Bunker do’s and dont’s

>
Published 09/12/2013 06:19:00
 

Many years ago I had the distinct pleasure and honour of playing Royal Lytham and St Annes, that fine links course just outside Blackpool. Lytham has for many years been a regular venue on the Open roster and is considered one of the tougher tests in golf. A number of aspects set it apart. Unusually, it starts with a par three, the clubhouse is only a few metres from the back of the green of the 18th hole, and there are 179 bunkers on the course. To put this in context, Pecanwood is South Africa's most bunkered course, I believe, and there are only some 108 bunkers there.

When I first read that there were approximately 1,000 bunkers at Whistling Straits I was sure someone had got the noughts wrong. Well, anyone who saw the coverage of the recent US PGA Championship will confirm that it certainly was not a case of a bunker here and a bunker there, but simply that there were bunkers everywhere! And so to my topic for the week the do's and don'ts from a rules perspective with regard to bunkers:

  1. A player is prohibited from testing the condition of the bunker and he is not allowed to touch the ground with his hand or a club before making his stroke. This also means he cannot touch the sand when taking his backswing. However, he is allowed to fairly take his stance.

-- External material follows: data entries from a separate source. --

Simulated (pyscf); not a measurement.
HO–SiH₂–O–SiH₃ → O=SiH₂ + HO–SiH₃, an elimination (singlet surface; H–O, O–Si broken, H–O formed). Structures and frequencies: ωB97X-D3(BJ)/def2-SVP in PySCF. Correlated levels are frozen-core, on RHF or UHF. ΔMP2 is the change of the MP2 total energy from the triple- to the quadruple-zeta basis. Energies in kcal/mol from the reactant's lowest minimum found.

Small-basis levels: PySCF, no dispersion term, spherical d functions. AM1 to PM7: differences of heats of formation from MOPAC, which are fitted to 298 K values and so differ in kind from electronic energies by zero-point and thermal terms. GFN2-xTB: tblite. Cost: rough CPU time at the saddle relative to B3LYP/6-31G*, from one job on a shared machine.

  2. Loose impediments lying in or touching the hazard may not be moved. This includes stones, even though readers may have observed tour players removing stones from bunkers. There is a special local rule in play for professional tournaments only.

  3. An exception to the rule allows a player to touch the ground as a result of or to prevent falling, in removing an obstruction and in measuring or retrieving a ball. A player is also allowed to place his clubs or a rake in a hazard before playing his stroke. The important word here is place ­ anything that constitutes "testing" of the condition of the bunker would be a breach.

  4. After making a stroke the player or his caddie may smooth the sand, even if the ball is still in the hazard, provided that nothing is done to improve the lie of the ball or assist the player in his subsequent play of the hole.

  5. Movable obstructions such as plastic bags, rakes, drinks cans etc, may be removed from the bunker without penalty.

  6. If a ball is declared unplayable in a bunker and the player decides to take the two clublength option, he must drop within the bunker. This also applies if he elects to keep the ball between himself and the hole and drop on the extension of that line. Obviously, if he takes the stroke and distance option he can drop outside the bunker.

  7. If a player plays a stroke from a bunker and fails to get the ball out and swings his club into the sand, even though he does not affect his new lie, he is in breach of the rule.

  8. Building a stance is not allowed, so if you are up against the face you cannot create a ledge to stand on to keep your balance.

  9. You are entitled to the lie and line of play you had when the ball came to rest so if, as a result of another player¹s stroke, either of these are altered, you may recreate the original position.

  10. The rules provide that a wrong ball cannot be played from a hazard, so if its discovered that you played the wrong ball out of the hazard, that stroke and any subsequent shots with that ball are cancelled and you can return to the bunker and play the right ball with no penalty.

  11. A final do, and this has nothing to do with the rules but rather a general tip on course management: make your first objective to get out of the bunker safely and then worry about how close to the pin you might hit it




Comments


1.  This includes stones, even though readers may have observed tour players removing stones from bunkers. There is a special local rule in play for professional tournaments only.

That is not the case, any committee may utilize it. Most clubs in the UK do.

comment by Doug Howell - 08/01/2015 13:19

2.  The rules provide that a wrong ball cannot be played from a hazard, so if its discovered that you played the wrong ball out of the hazard, that stroke and any subsequent shots with that ball are cancelled and you can return to the bunker and play the right ball with no penalty.

The rule was changed a few years ago.